SMTP #
- SMTP works over TCP
- The MTA (message transfer agent) actually sends the mail over TCP
- The system administrator sets up the MTA
- The user-agent is what the user interacts with, and this communicates with the MTA to send the mail
- This is the gui (e.g. outlook) or cli (
mail
)
- Each host has a mailbox
- All SMTP is is a protocol from sending mail from one system to the mailbox on another host
- DNS mx records indicate mail servers for a given host
- e.g. can run
host google.com
and some mail servers will be listed
host -a google.com
will print out preference values for each alternate mail server
- Mx records with the lowest preference value are tried first
- If your server has a domain name of mydomain.com, each user will have a mailbox of user@mydomain.com
- (all system users don’t necessarily have a mailbox but can be added to)

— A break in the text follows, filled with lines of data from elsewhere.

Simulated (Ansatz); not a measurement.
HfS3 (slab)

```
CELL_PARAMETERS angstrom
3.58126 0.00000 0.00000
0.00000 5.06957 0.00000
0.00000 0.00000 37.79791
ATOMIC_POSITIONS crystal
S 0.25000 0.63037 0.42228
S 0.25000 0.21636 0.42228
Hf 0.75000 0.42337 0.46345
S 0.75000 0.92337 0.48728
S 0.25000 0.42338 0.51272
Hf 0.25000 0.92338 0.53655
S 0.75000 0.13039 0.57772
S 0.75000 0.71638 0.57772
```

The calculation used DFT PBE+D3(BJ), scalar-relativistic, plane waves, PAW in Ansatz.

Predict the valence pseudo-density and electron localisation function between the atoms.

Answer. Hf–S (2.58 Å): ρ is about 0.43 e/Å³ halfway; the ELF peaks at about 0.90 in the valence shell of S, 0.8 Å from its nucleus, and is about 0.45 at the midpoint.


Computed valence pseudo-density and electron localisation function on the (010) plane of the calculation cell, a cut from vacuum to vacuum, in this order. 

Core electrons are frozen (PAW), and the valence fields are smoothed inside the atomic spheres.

- The mailbox will be in the
/var/mail/<user>
directory
- You need to install an MTA to send mail locally
- Can see this by trying to run
mail --debug-level=2 <recipient>
- It will try to send mail from
<user>@hostname.com
Email Parts #
- Envelope (MAIL from, RCPT To, etc.)
- Headers
- Possible headers
- Reply-To
- X-Phone
- X-Mailer
- To
- Subject
- Message-Id
- From
- Date
- Received
- etc.
- Headers starting with X are used-defined
- The user-agent adds some headers, then the MTA adds some headers
- Body
Relay Agents #
- Generally, local MTAs communicate with a relay MTA which then communicates with the internet
- Any nonlocal outgoing mail gets sent to the relay agent
- The relay agent then passes it on to the destination
- SMTP is used for this connection between local MTA and nonlocal MTAs
General Timeline/Outline #
- Client queues message through client user-agent
- Message is passed to client MTA
- Client MTA opens up TCP connection to the destination mail server (where the mail is going/mailboxes are hosted) and sends the mail
- This goes into the user mailbox
- The user then uses a user-agent to view the mail
Multipurpose Internet Mail Extensions (MIME) #
- SMTP supports extensions that are backwards compatible with the original protocol
- Originally, email body had to be NVT Ascii
- MIME defines an extension that allows for structure in the email body
- It just adds new headers that tells the recipient the structure of the body
- MIME Headers (not all required)
- Mime-Version
- Content-Type (e.g. Text/Plain, Application/JSON)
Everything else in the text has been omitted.